DraconicAcid - 27-12-2021 at 15:31

Sodium will not react with toluene or other hydrocarbons (apart from alkynes, possibly)- when I as a grad student, most of our solvents (benzene, toluene, ethers, alkanes) were purified by refluxing over sodium (with a bit of benzophenone) under nitrogen for an hour or two before distillation. The benzophenone was there as an indicator- if it formed the blue radical anion with sodium, you knew it was very dry.

I don't think the reaction with 5-10% isobutanol would be very violent, but I'd dry it with something else first, just be be safe.

DocX - 30-12-2021 at 00:16

This was perfect! Thank you so much. If I pull that off, I have a relatively cheap and readily accessible true OTC source of toluene.

Jome - 8-5-2022 at 04:13

I have the same problem as Mixe, toluene is only available as a toluene-acetone-isobutanol mix in the ratio 70-80/15-20/5-10% respectively.

Acetone is completely miscible with water so that'll be easy, just a sep funnel and some water washings. Any remaining acetone (bp=56 C) will be gone long before anything else starts distilling over. I looked up the boiling points (in C of course) of any possible azeotropes as well as the pure substances:

110.6 Toluene
108.4 Isobutanol
101.2 Toluene/Isobutanol azeotrope 55.5% toluene
100.0 Water
89.7 Isobutanol/water heterogeneous azeotrope 30% water
85.0 Toluene/Water heterogeneous azeotrope, 20.2% water.

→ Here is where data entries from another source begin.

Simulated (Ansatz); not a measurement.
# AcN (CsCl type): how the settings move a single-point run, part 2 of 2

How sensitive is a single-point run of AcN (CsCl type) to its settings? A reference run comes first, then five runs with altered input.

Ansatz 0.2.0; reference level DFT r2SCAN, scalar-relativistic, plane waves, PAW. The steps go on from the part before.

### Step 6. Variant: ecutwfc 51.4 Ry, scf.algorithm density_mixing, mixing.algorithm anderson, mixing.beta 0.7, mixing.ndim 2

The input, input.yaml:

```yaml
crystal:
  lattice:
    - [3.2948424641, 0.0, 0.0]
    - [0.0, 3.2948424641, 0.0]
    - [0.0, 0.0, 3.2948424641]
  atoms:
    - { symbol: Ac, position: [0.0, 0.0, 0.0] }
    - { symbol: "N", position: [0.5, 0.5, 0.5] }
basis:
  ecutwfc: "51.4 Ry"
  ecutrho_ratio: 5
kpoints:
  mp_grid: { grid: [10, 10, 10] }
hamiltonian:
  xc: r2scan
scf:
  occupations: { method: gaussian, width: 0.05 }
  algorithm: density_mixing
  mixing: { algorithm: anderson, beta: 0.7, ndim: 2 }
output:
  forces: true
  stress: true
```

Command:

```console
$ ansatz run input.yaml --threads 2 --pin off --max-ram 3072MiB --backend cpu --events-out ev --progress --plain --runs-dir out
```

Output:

The obvious solution is to, as stated before in the thread, just fractionally distill off IBA/toluene followed by only toluene, sacrificing the required amount of toluene to form the 44.4/55.5 IBA/Toluene azeotrope. There is a 9.4 C difference between the azeotrope and toluene.


BUT, if a small amount of water was added instead, would said water all be consumed by forming Toluene/water vapor first, with negligible isobutanol following due to the water vapor "preferring" to form a vapor mix with toluene? The difference in BP isn't big (4.7 C), but if the water runs out....This is as you might've guessed, both a "fundamentals" and a practical question for me, but it's been gnawing at my mind lately and I don't know how to formulate in order to "just google" such a complex question.



Keras - 8-5-2022 at 05:33

Esterify the iBuOH with a high boiling carboxylic acid, e.g. benzoic acid, and use a Dean Stark to remove toluene/water azeotrope. You will get isobutyl benzoate, b.p. 241 (Practical Organic Chemistry, Mann and Saunders, p. 546), so easily separable from toluene by cranking up the heat once you don’t collect anymore water/toluene/iBuOH azeotrope

Tsjerk - 8-5-2022 at 06:52

@Jome: unless you have a very efficient column you would end up distilling a mixture of water/toluene and water/isobutanol, as the 5 degree difference is very small.

So getting clean isobutanol out of the mixture will be hard, but the different azeotropes do make it possible to end up with clean toluene.

Dr.Bob - 9-5-2022 at 11:16

I would do some test distillations first and then collect fractions for every 10% of the volume or every few degree change and just see if any are pure. It will not be trivial to separate them completely, but it should be possible to get at least a few fractions of distillate that are mostly one component, then they can be pooled and redistilled again to get nearly pure material. Then I would try to remove the last traces of alcohol or water. Trying to remove bulk water or alcohol with sodium would make a big mess or fire, most likely, but should be easy after one or two distillations. And certainly trapping the isobutyl alcohol as an ester might work, but you might add some acetyl chloride and distill off the isobutyl acetate at 118, which is above the toluene. It might be useful for something.